Thursday, May 19, 2011
Becoming one of 'those' people
Yesterday Brooke and I were at Sprouts Farmer's Market bright and early to pick up our produce for the week (Brooke must not be mine because she likes to wake up with the sun), and when the cashier asked me what I was doing with my four pounds of organic apples I was thrilled. Even before my reply I was basking the glow of her certain awe.
"I'm making her baby food," I replied.
Then she twisted her face up and said the one thing I wasn't expecting.
"Ohhhh, you're one of those."
It wasn't followed by a goofy grin to indicate she was just good-naturedly chiding me. Just straight-faced condescension.

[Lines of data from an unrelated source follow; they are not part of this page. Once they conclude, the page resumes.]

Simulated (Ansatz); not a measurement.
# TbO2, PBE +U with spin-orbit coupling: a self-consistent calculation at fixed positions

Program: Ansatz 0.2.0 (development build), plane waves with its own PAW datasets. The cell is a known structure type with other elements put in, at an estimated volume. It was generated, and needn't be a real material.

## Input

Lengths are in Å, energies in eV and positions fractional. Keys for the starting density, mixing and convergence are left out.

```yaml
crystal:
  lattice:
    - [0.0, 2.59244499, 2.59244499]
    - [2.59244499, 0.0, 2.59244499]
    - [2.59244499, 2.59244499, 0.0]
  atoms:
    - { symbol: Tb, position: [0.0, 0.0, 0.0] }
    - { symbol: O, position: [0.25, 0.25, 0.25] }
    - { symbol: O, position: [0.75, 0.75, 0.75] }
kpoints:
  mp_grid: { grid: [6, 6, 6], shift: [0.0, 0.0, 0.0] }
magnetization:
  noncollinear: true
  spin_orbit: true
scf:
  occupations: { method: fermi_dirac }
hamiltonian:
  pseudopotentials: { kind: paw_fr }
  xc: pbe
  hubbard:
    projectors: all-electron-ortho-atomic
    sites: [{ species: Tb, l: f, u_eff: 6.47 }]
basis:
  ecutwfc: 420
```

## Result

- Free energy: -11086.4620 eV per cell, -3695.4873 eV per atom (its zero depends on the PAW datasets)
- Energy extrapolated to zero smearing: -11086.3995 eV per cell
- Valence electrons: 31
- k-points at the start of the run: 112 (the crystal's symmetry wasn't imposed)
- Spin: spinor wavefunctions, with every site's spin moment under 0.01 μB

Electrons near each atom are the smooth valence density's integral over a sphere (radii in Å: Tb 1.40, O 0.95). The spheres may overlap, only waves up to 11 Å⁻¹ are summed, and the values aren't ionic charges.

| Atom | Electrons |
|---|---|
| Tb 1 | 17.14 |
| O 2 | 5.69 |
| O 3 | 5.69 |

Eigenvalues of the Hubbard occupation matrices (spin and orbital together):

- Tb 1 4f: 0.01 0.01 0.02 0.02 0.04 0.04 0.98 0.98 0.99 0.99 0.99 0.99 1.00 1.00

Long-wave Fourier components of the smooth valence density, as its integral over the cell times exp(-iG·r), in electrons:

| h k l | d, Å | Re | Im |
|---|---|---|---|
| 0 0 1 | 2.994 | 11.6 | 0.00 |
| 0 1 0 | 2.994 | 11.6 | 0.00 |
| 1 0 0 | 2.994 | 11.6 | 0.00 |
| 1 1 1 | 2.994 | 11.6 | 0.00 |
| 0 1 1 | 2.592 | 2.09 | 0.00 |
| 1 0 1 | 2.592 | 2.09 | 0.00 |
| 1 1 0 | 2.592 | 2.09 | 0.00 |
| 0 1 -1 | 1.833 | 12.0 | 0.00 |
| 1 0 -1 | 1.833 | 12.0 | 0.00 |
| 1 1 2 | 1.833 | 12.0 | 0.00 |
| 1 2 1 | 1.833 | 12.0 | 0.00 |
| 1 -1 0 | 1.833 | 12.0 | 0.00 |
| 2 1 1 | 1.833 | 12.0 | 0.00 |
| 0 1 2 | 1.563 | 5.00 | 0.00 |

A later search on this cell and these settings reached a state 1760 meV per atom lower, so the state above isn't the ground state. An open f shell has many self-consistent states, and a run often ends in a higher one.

To say I was taken aback was an understatement. Sprouts is part of the holy trinity for organic-cooking, vegan-loving, gluten-free soccer moms all across the west (along with Whole Foods and Sunflower Market) and I didn't expect to get anything other than a friendly nod of approval at my buying and cooking choices.
Had I really become one of 'them'? And who are 'they'? Are they pod-women? Alien life-forces put here to make those who buy Gerber food and Huggies feel bad about themselves? Did I want to be one of them at all?
The answer is that I'm proud to be a part-time member of 'those' people.
I come from a Republican voting, SUV-driving, meat and potatoes kind of family. When I bring up multi-vitamins and low-VOC paint to my parents they gently roll their eyes, just as they did when I refused to eat steak as a kid. I could tell my mom checked out every time I talked about the gorgeous organic bedding and carriers that we bought for Brooke's arrival, and my Dad looked at me like I was insane when we declared our intent to cloth diaper.
The cloth diapering didn't necessarily start from a desire to save the planet. I was cloth diapered as an infant because I was allergic to disposables. In fear that Brooke may inherit my skin sensitivity I thought it would be smart to prepare for the worst, so I looked into cloth diapers. The world of safety pins, plastic pants, and leakage is a thing of the past. Cloth diapers are amazing now, and just as easy as disposables. I was sold from the first cloth diaper website I perused, and the fact that I managed to sway Corey in that direction is testament to the fact that they are easy and far less gross than you are thinking if you haven't used them.
At this point the environmental factor and the 'granola-ness' of the situation was really icing on the cake, but I thought it was silly to stop there.
With little effort or problem we have stepped up our recycling, purchased organic clothing and food when possible, hung a clothesline, stopped spraying pesticide inside the home, and we're even considering a hybrid SUV for our future car purchase.
But, before you decide that I'm about to start campaigning for Al Gore to run the world I should let it be known that our house uses cushy, soft toilet paper that probably took ten acres of rain forest to make, we use disposable wipes on Brooke's dirty little baby butt (Corey put his foot down when it came to cloth wipes), and my carcinogenic candles are burning in the kitchen right now while the dishwasher runs at peak hours filled with nasty old Electrasol and Jet-Dry.
It's true that I am making Brooke's baby food from fresh, organic Gala apples, but I also have a cupboard full of Gerber that I got on sale right before she was born. And while we love our cloth diapers during the day, hippie moms would shun us from the playgroup because we use disposables at night (the diaper rash is horrible if we don't).
And while the label still irks me, the nice part of the 'them club' is that you don't have to be a member all the time. It's not an all-or-nothing type decision as I choose to believe that every little bit helps and any smart and healthy choices you make are beneficial, no matter how many hours you let your infant chew on the rattle that fell on the floor *twice* when you haven't mopped since Monday. Not that I would do that. I mean, c'mon, I am one of 'them' after all.